Free Syrian Army fighter in Aleppo
Free Syrian Army fighter in AleppoReuters

U.S. Secretary of State on Sunday blamed Syrian President Bashar al-Assad for the breakdown of talks between the Syrian government and rebel groups. Assad, he said, was “intransigent” and “obstructionist,” and his current attitude precluded any chance of reaching a settlement in Syria, now in its third year of civil war.

“None of us are surprised that the talks have been hard, and that we are at a difficult moment, but we should all agree that the al-Assad regime’s obstruction has made progress even tougher,” Kerry said. Assad, he added, would bear the responsibility for the results “if his regime continues with its intransigence in the talks and its brutal tactics on the ground.”

The second round of talks between rebels and the government broke off Saturday, with no results. No date has been set for further talks, and it was not clear that any further talks would take place at all, officials said.

Kerry said that the U.S. remained committed to bringing about a solution using diplomatic means, despite what he called the current “recess” in the talks.

“There’s no recess in the suffering of the Syrian people, and the parties and the international community must use the recess in the Geneva talks to determine how best to use this time and its resumption to find a political solution to this horrific civil war,” he said.

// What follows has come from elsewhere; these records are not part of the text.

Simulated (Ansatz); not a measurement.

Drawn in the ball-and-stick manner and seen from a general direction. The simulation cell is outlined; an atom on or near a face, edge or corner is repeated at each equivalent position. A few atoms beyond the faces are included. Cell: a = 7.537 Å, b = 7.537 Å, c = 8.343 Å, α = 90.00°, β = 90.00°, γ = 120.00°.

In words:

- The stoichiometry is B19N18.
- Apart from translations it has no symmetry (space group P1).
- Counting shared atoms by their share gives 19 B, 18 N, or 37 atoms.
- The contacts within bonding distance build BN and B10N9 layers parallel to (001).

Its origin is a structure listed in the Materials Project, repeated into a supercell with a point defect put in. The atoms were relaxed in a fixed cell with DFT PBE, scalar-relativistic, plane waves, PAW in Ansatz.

According to human rights groups, more than 140,000 people, over 7,000 of them children, have been killed in the ongoing civil war. That, UK-based Syrian Observatory for Human Rights said that figure does not include “the fate of more than 180,000 people missing inside the regime's prisons, nor does it include more than 7,000 detained by regime forces and armed groups loyal to it, or the hundreds of people kidnapped (by rebel groups) because they are believed to be regime loyalists,” the group said.